Kitty was and always will be the Queen of Country Music. Not only did she open up the door for us other girls, she also continued to be such a lady, mother, and grandmother. Marty told me a story about being backstage at the Opry one evening. There were a couple of young girl singers that were a little upset because they came in to do a special performance and were all wearing the same dress. A little rift developed, which Marty helped with his usual back and forth teasing [laughs]. Finally towards the end of the night he got them together and said, “Girls, look at this.” Kitty Wells was walking out carrying her own guitar case. “That’s all you need right there.”

I actually kept Bill Phillip’s little seven-year-old boy while he went out onstage that night [Phillips’ biggest hit was a No. 6 C&W rendering of Dolly Parton’s “Put It Off Until Tomorrow” featuring the driven blonde bombshell on harmony vocals in 1966]. Man, I thought I was famous [laughs]. I sang at the Midnite Jamboree, and I got to meet Opry announcer Grant Turner, Ernest Tubb, and Loretta Lynn. Shaking Loretta’s hand was unbelievable.
Then I went back home and did what I ordinarily did [Smith was a devoted housewife]. Bill called one day and said, “We’d like you to come to Nashville and do some demos.” Bill had written songs that he wanted Skeeter Davis and Kitty Wells to consider recording. Some were also intended as duets, and Bill likely wanted to hear a girl’s voice like mine on the demo alongside his. I came to town and did the demos. Bill left Nashville and went on the road. I left town and went back home.

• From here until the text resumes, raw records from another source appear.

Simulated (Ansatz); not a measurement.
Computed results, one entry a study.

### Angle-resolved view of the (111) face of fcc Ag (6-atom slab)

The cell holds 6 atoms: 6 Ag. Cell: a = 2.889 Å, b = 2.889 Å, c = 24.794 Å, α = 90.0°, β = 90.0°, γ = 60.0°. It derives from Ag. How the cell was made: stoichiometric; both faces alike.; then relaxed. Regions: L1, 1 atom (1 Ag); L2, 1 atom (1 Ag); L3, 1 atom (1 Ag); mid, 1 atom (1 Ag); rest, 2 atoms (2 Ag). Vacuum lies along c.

Bill’s first manager Hubert Long sent the tape to Chet Atkins. He loved it and wanted to sign me to RCA Victor [Atkins commanded RCA’s Nashville division]. However, Chet was too busy with so many hot artists that he was producing already [and he was a pioneering guitarist releasing his own records], so he turned me over to a new guy that he had just hired to help out named Bob Ferguson.
Bob wound up producing me for nine years, starting with “Once a Day” [cut on July 16, 1964, at the famed RCA Studio B in Nashville, Anderson’s composition became the first-ever debut single by a female country artist to reach No. 1] until I switched over to Columbia Records [Smith’s debut Columbia recording was the rollicking No. 10 C&W “Ain’t Love a Good Thing,” tracked on January 22, 1973, with George Richey manning the console. Smith soon chose Ray Baker as her production muse, sticking with him for the remainder of the ’70s, including her brief tenure on Fred Foster’s Monument Records]. Bob also produced Dolly Parton and Porter Wagoner’s material as well as Chet. He’s the one who produced the majority of my hits [27 Top 40 C&W singles], helped create my sound, and found my steel guitar Weldon Myrick. Everything just seemed to fall in line for me. I didn’t really aim for it.